Every CSO has experienced that rare security project that takes life quickly and moves with a force of its own. The project seems to leave port without you. You wake up at night thinking through what might have been missed, trying to take solace in the rapid progress.
That, at least, is preferable to the project that just can't get under way—like my efforts to develop a background check program. Doing this can be a real challenge at a company that has operated for decades without anything more than a rudimentary screening to verify the accuracy of an applicant's education and work history. For those who must wrestle with this type of challenge, there is dangerous shoal water all around you.
It started when, as an outgrowth of our nation's new understanding of risk after 9/11, my industry self-administered a set of standards regarding background investigations. The inherent problem with a collective industrywide approach, though, is that it typically results in watered-down standards language with little direction. The room for company interpretation undermines the objective of demonstrating to Congress that the private sector can police itself, and it leaves CSOs in a precarious position, with few tools to help us overcome institutional obstacles.
I am the optimist, though, and my team and I rushed to work with key stakeholders, including human resources, legal and corporate compliance. I remember feeling good about how the project was being formulated. We had worked effectively enough with human resources on projects in the past, and it seemed like we were all speaking the same language.
The feeling would soon change. The artifacts of each organization's beliefs began to manifest themselves in missed milestones, unclear language and documents that could never shake their "draft" marking. The project started to feel like the little ship that couldn't. Every time we set sail, the S.S. Human Resources tugboat took us back to port.
Meanwhile, the security group had been given the required leeway to institute contractual requirements to manage risk with our partners and suppliers. It got so bad that the window washers contracted to clean our corporate headquarters had more stringent background checks and requirements than our own employees, who were operating processes that make up a portion of the nation's critical infrastructure.
Compromise is a necessary tactic. The hard part is drawing lines that preserve the intent of a given program. Let's take a look at why drawing those lines was harder than I expected and, in the end, impossible.
Hard question #1: Do the circumstances of a crime matter?

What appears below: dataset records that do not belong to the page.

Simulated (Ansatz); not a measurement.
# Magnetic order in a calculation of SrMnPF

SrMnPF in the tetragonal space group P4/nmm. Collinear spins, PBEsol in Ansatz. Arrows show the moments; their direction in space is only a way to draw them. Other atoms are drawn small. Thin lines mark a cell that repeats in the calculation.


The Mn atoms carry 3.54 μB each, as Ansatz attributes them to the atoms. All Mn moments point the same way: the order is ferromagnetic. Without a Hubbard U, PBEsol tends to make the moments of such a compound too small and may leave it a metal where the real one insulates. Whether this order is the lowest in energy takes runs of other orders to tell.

The trouble started when the human resources department's selected project manager was the company's diversity manager. I respect individuals and their diverse backgrounds, but I didn't anticipate, for instance, a discussion that certain felonies might sometimes be acceptable.
Acceptable? For security professionals, it can be hard to see the patterns exhibited by felons and not link them to missing qualities like integrity. We see those who are found guilty of serious crimes as missing the necessary qualities to support trust. I had the idea that any felony might disqualify employment.
Others who are less exposed to rap sheets, however, seemed to view the crimes as possibly resulting from particular circumstances and, therefore, less likely to be repeated. Human resources wanted to pick small windows for applicable criminal findings, with the basic belief that people can change and should get another chance. I was made to feel like an insensitive and nonhuman security thug.
My group and I had some theories about why this was happening—the most likely one being that others in the group either identified with individuals who had records or felt guilty about having themselves committed a crime of some sort. I wasn't trying to judge anyone, but I did want to assist the company in deciding whether or not to extend a privilege (employment) to someone. I would offer examples that would get everyone to say, "Yes, that makes sense." But within minutes, the HR reps' common beliefs would reassert, and they would argue that a single bad decision (for example, felonious assault) doesn't always mean an engineer can't be a good engineer.
Hard question #2: How do you conduct a background investigation?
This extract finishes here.